Editorial, Opinion

EDITORIAL: Not voting is counterintuitive to societal change

Our country lies in a state of disarray. After watching the first presidential debate on Tuesday, it’s no stretch to say our democracy is anything short of shameful.

The candidates bickered on live television for the whole world to watch. And we saw, yet again, the partisan divide making politics an unsolvable, pointless battle.

So, let’s abolish the system and not vote in November! That will solve our problems, right?


In reality, the only progress that will generate is this: nothing.

Many young, leftist voters have expressed their burning disdain for the government and are protesting the upcoming election by not voting. In theory, this is a noble effort to dismantle the broken systems we operate under. But in practice, it is an unproductive use of their constitutional right as a citizen.

People have valid reasons to be angry with our country. Some of the strongest opponents of the election are those who have been consistently oppressed by American institutions. They don’t want to contribute anymore.
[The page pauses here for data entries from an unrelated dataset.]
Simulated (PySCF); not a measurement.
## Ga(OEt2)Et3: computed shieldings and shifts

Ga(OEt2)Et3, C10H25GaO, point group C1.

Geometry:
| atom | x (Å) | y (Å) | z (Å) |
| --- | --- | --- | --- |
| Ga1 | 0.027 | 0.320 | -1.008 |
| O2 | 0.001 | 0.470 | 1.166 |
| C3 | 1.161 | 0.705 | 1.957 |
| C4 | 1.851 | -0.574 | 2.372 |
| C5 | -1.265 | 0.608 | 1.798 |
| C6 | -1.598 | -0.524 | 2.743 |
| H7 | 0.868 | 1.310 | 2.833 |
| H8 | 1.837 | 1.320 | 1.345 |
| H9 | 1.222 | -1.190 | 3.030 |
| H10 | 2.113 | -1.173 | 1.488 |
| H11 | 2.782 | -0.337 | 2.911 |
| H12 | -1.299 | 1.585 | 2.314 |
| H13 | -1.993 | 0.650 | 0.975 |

But, those same groups are squandering an ability granted to them by those who fought valiantly for their right to vote in the first place. This is a privilege among so many others — freedom of speech, individual autonomy, a representative democracy — that people would, and did, die for.

How did we get here? We fought, we protested and we voted.

You cannot ignore that history. Progress is about building upon the strides we have already made, not backtracking because there are still obstacles in the way. Doing so minimizes the work of our ancestors.

If those who hope to take a stand by not voting want to see actual results from that act of protest, they must organize and gain traction. As of now, there is no large and unified effort.

As a result, the people voicing their reluctance to vote come across only as privileged. They have determined that there isn’t much at stake with this election. They can sit it out and wage their battles another way.

Yet, not voting is completely counterproductive to their cause. You want to protect minorities and abolish all the systems that abuse them by staying silent? And in such a disorganized effort? That sort of “rebellion” has no effect unless everyone joins together. This is what makes the major political parties so powerful in the first place: they unionize their voices.

Not voting while staying vocal about your grievances with this country is more hypocritical than it is noble. Your one chance to be as loud as you can is through voting. And in America, your vote actually means something. While forms of voter suppression do remain, we are lucky enough to not live under the iron fist of a dictatorship with elections that are completely rigged.

The voter turnout rate in the 2016 presidential election was around 61 percent of eligible voters. The percentage was even lower for the 18-29 demographic at only 46 percent in the 2016 election, according to the U.S. Census Bureau.

If you don’t vote, you will just add to that percentage of eligible voters who didn’t exercise their constitutional rights. Unless hundreds of thousands of people joined forces to centralize this movement, then the election would run relatively the same. You’re not going to cause an upset by not going to the polls.

To put it simply, a president is going to be elected on Nov. 3 whether you vote or not. You should at least contribute to democracy. If your desired candidate is not picked, then get angry. Lobby. Protest. But do not silence yourself out of the stubbornness of choosing whatever moral high ground you think there is.

This election in particular, many feel morally conflicted when looking at our presidential options. Two major hurdles are the sexual assault allegations and histories of racist choices that follow both candidates. How have we become a society that must settle with these choices? The bar is on the ground.

But by voting for either President Donald Trump or former Vice President Joe Biden, you are not voting for the ultimate state of our country. You are voting to help push it in the right direction.

So much pressure is placed around voting, especially in presidential elections, that it has blown up into a large commitment. We are trying to search for the perfect candidate, that matches all our thoughts on the political agenda.

But your perfect politician does not exist, especially not with the polarization we currently have. You must choose someone who aligns the best with those beliefs. You are not advocating for all of their policies, and you are definitely not devoting your life to their work. But you shouldn’t be silent at home and then complain when bad candidates are in office.

There are also more questions on the ballot than simply that of the presidential candidate, and they are just as, if not more, important.

It has to be acknowledged, however, that some people are truly neutral or uniformed on issues, and don’t understand the complexities of all the choices. Making an ill-informed choice may be more dangerous and unrepresentative of democracy than no choice at all.

But if you do have an opinion on the options presented, you cannot sit on your high horse and launch a solo rebellion against the system. You are one piece in a very large, very complicated puzzle. You must use that to help you enact the change you want. Otherwise, the systems you so complain about, the ones that are oppressing you, will only continue to do so.